Content Marketing: Case studies are stories — so be a storyteller
Have you ever watched a movie that was happy from beginning to end? Just sunshine and roses and everyone was happy and lovely the whole time? Probably not, but if you have, I’m sorry because it must have been terrible. Every good story needs struggle.
In a good story, no one is happy for more than a few seconds (usually at the end). Cinderella and Snow White struggle. Odysseus struggles. Snooki struggles. What engages us is our connection to the character’s feelings. We relate to them and we want the character to win.
This is why customer testimonials are powerful. People see the quote and think, “This is a real person, just like me! And look, they love this thing!” A good testimonial wonderfully illustrates why someone should buy your product, and it resonates because people relate to the customer.
3 Elements of Storytelling
A one-sentence testimonial has to hold attention for about a microsecond, so it does not have to be extremely engaging. But case studies are different. They require more commitment from the reader. If you describe how a customer needed a “new solution,” and identified your brand as a “market leader,” and now everyone is happy-happy-happy, then no one will care. No one will read it.
This is not some cockamamie theory I cooked up. Jerry Cleaver’s Immediate Fiction is a fantastic book on storytelling and writing. It outlines the three elements of every good story. Greatly simplified, they are:
- Conflict – there is a big problem
- Action – the character fights the problem
- Resolution – there is a clear ending
More-engaging case studies
Look at your case studies. Give one a good read … I bet that wasn’t very fun, right? You probably just read a list of your product features re-worked into paragraphs and sprinkled with quotes.

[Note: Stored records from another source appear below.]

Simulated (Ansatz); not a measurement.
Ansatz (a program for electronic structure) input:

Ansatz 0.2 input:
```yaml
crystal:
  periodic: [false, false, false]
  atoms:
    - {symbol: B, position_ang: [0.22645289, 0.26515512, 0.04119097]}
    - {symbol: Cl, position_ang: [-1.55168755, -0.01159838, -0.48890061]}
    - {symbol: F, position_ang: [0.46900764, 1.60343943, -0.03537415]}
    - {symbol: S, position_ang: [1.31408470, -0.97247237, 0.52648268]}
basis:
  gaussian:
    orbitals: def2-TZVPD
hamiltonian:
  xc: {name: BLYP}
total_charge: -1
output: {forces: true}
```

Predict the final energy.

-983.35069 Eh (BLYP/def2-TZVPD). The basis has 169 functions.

What’s great about case studies is that they fit the story model perfectly. Here’s how it works:
- Conflict – a person has a big problem
- Action – the person finds you, becomes a customer, and works to solve the problem
- Resolution – the problem is solved and the person is happy
The key here is to thoroughly describe the person (or company). Explain who they are, what they do, and what problem they have. Outline the steps they take to solve the problem. Give quotes on how they feel throughout the process. This will emotionally connect the “character” to the reader.
But don’t leave yourself out of the story. You’re the main character’s sidekick. You are the prison guard that breaks them out of jail. You are the friend that helps them leave an abusive husband. Explain how you were there every step of the way, helping to solve the problem and combating the challenges. And of course, you should always have a happy ending.